Tuesday, July 06, 2010

Richard O. Rose: A Mid-Century Mystery

Last week frequent Today's Inspiration contributor David Roach did it again; he sprung a bunch of scans on me by another wonderful mid-century British illustrator: Richard O. Rose.


David writes, "Another illo from John Bull – with a use of perspective which reminds me of a great shot by Noel Sickles in the recent book of his art."



He continues, "... ultra clean lines and subtle pastel colours , a great artist I’ve actually seen very little by."


"I suspect that underneath it all Rose was probably inspired by Ronald Searle but he’s one of those artists it’s hard to pin down..."

"... is he a cartoonist doing straight stuff, or a straight man doing cartoons?"

David concludes, "A friend of mine thinks [Rose] might have done a few ads – which wouldn’t be a great revelation – but as for any personal details – zilch."

David and I are hoping that, as has happened so often before, by presenting Richard O. Rose on Today's Inspiration, someone from the community will step forward with additional information.

* More of Richard O. Rose's terrific illustrations - again with thanks to David Roach - tomorrow!

* Addendum to the Arnold Friberg post: Greg Newbold has done a follow-up post on Friberg, visit Greg's blog for more!


  1. What a great illustrator!

  2. This is fantastic work! I'm really taken aback by his use of color - those are some gorgeous hues, especially on that John Bull cover. Man, I hope someone dredges up more scans of Rose's work.
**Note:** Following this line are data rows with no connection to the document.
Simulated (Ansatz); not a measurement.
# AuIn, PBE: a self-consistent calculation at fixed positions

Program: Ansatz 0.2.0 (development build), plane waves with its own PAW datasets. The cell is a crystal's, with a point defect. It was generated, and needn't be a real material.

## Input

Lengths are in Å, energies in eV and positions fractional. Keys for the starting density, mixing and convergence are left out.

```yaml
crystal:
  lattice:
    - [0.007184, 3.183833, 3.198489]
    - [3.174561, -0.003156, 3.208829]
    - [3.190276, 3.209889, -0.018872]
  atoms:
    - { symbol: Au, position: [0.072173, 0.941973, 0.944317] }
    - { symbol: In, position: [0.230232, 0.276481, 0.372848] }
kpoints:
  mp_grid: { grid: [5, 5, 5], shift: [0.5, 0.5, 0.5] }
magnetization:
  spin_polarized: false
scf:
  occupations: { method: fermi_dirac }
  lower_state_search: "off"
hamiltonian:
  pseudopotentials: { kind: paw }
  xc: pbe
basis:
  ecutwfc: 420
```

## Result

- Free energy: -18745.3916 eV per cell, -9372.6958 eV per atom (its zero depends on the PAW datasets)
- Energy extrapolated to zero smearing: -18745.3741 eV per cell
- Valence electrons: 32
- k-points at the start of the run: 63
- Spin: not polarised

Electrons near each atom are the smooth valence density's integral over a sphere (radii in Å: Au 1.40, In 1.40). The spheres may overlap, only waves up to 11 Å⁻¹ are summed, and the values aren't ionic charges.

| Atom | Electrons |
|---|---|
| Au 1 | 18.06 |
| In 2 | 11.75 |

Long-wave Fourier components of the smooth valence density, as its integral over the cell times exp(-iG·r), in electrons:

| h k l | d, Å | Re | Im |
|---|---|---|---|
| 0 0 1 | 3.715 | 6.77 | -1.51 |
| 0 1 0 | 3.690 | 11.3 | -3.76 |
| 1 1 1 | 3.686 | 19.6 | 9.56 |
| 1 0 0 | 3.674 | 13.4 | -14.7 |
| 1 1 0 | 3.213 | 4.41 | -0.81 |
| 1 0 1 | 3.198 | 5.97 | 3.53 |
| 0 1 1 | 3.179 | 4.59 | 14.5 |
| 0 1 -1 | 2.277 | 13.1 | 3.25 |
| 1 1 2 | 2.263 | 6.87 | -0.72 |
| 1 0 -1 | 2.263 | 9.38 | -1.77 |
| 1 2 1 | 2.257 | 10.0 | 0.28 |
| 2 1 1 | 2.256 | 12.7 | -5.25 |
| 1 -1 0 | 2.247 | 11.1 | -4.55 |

    In terms of inspirations, though, I don't see much Ronald Searle. If anything, he's plays the line between loose/tight, realistic/cartoonish like Jack Davis. But given his British roots, the look of his characters, and his palette, I'd be really surprised if he wasn't influenced by Arthur Rackham.

    Whoever his influences are, he does wonderful stuff!

  3. These are terrific. I had to jump over to the Flickr pages and view them at their largest. I noticed a technique used by Hal Ketchum, and others, where the outlines drop out and they complete the shape with interior lines. In one case where a boy is running, the entire bottom of his pants are not drawn and the shape is defined by a color tone.

    I love this kind of thing and have never thought to use it myself.

  4. Yikes, I meant Hank Ketcham! There is a Hal Ketchum but he wasn't who I was referring to.

  5. These are really superb! Thanks for putting them up!

  6. Chad Sterling4:39 AM

    That illustration/cartoon style is reminiscent of some of Al Dorne's best pieces.Can't see him being a big influence in the UK though.

  7. My first view of his work was also in John Bull. He did various pieces in a similar vein between 1954 to 1958 to my knowledge. But personal bio? Nope sorry, can't help either...here's hoping readers will come forward

  8. That flickr set of Rose's is just stunning! As usual, thanks for bringing this to us Leif.

  9. Hi,I have just googled Richard Rose following the death of his sister Joan Overend Rose at the age of 101, 2nd cousin to my husband Andrew Barton. Richard was born on 1912 in Sutton Surrey and moved to Herne Bay in the late 20's. He was a bomber in the Royal Airforce during the second world war. He was an illustrator for John Bull and a number of other publishers, including Macmillan for the Nipper series, Penguin books. Unfortunately we do not know everyone that Richard illustrated for. We have a few beautiful paintings he did. We also have a some sketches and a sketch book that we have come across on clearing out Joan's belonging. If you are interested in seeing these please let me know. Regards Trish Barton

  10. Richard O Rose drew an illustration for my dad in 1969 as a "going away card" from Lockheed Missiles & Space Company. My dad left Lockheed to go teach at a University so Mr Rose drew my dad in cap and gown flying away on a Lockheed missile. The card was then signed by my dad's colleagues. The drawing is a bit faded, but I can scan it and post it if anyone wants to see it.